Nigeria’s Fuel Shortage Won’t Affect Ghana – ACEP
The Africa Centre for Energy Policy (ACEP), has ruled out any impact of the fuel shortage in Nigeria on Ghana.
The energy think tank explains that, Ghana’s decision to review downwards its sulphur content for imported petroleum products, limits it from importing fuel from Nigeria.
Nigeria has for the past three weeks been hit with fuel shortages particularly in Lagos and Abuja.
The development has left commuters and drivers stranded. The government is seeking to improve its refinery system, and increase local supply going forward.
But commenting on the issue, the Executive Director for ACEP, Benjamin Boakye, told Citi Business News that the move will least affect fuel supplies in Ghana.
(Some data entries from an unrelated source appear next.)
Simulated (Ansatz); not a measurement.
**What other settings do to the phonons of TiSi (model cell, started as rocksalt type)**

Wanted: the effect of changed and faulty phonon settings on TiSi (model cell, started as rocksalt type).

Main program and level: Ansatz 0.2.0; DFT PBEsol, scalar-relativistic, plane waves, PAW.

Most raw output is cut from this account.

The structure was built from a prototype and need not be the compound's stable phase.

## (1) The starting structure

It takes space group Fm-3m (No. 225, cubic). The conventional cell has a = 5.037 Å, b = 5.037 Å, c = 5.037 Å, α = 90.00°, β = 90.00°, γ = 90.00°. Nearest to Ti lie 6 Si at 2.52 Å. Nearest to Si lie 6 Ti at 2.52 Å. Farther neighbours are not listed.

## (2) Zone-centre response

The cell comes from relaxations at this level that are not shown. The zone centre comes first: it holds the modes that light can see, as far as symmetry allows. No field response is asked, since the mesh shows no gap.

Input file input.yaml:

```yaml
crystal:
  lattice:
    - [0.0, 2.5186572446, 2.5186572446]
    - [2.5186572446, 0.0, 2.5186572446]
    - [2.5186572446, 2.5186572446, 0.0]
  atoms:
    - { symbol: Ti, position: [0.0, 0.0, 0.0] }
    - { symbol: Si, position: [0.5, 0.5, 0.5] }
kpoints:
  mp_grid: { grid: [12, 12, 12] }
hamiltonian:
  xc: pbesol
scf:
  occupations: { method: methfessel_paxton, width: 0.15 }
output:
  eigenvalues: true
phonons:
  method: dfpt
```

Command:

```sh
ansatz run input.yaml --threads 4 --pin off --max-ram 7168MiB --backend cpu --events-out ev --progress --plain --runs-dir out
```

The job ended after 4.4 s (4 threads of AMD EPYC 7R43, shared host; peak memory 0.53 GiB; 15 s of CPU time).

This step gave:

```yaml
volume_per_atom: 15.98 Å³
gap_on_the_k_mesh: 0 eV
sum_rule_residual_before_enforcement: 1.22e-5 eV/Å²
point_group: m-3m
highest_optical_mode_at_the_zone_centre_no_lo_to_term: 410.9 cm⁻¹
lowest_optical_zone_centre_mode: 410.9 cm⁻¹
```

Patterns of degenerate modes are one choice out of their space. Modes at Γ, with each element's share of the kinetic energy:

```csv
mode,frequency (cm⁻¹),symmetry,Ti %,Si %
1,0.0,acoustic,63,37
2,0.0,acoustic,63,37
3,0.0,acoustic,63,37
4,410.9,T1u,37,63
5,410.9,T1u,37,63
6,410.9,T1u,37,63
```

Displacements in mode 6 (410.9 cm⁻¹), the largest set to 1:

“It is a unique situation for Nigeria; I do not see a direct implication on Ghana particularly when we have moved away from the product specification that defined the region. In the past we had similar range of products and therefore Nigeria was driving the market so what was going through Nigeria same time could have reached Ghana, Togo and Benin and sometimes Ivory Coast and so we had one cargo moving throughout the sub-region.”
Mr. Boakye however explained to Citi Business News that the absence of a robust system to improve local production and supply of refined products, could have triggered the massive impact of the shortage.
In his view, the government should work to improve the local base so as not to lose the hindsight benefit of its local content laws.
“I think Nigeria is trying to implement some aggressive local content rules which it intends to take some market away from the big players and I think that is the implication of having an aggressive approach when you do not have strong indigenous companies to drive the market. So it must ensure that consumers and do not suffer from something that is well intended,” he further asserted.
Nigerian authorities to the rescue
Bloomberg reports that the Nigerian Vice President Yemi Osinbajo on Christmas Eve made a surprise visit to petrol stations in the commercial hub Lagos, where motorists had been queuing for hours as the nation grappled with a fuel crisis.
The government and the Nigerian National Petroleum Corporation are working to address the issue “as quickly as possible,” Osinbajo was cited as saying in a statement emailed by his office on Monday. “People have gone through a lot of pain and anguish in the past few days, and that is deeply regretted.”
Revamp TOR to save Ghana from similar fate
In a related development, the Institute of Energy Security (IES) has impressed on the government to work to improve Ghana’s local supply of petroleum products.
In IES’s view, the reduction in imports will largely hinge on the ability to revamp operations of the Tema Oil Refinery (TOR).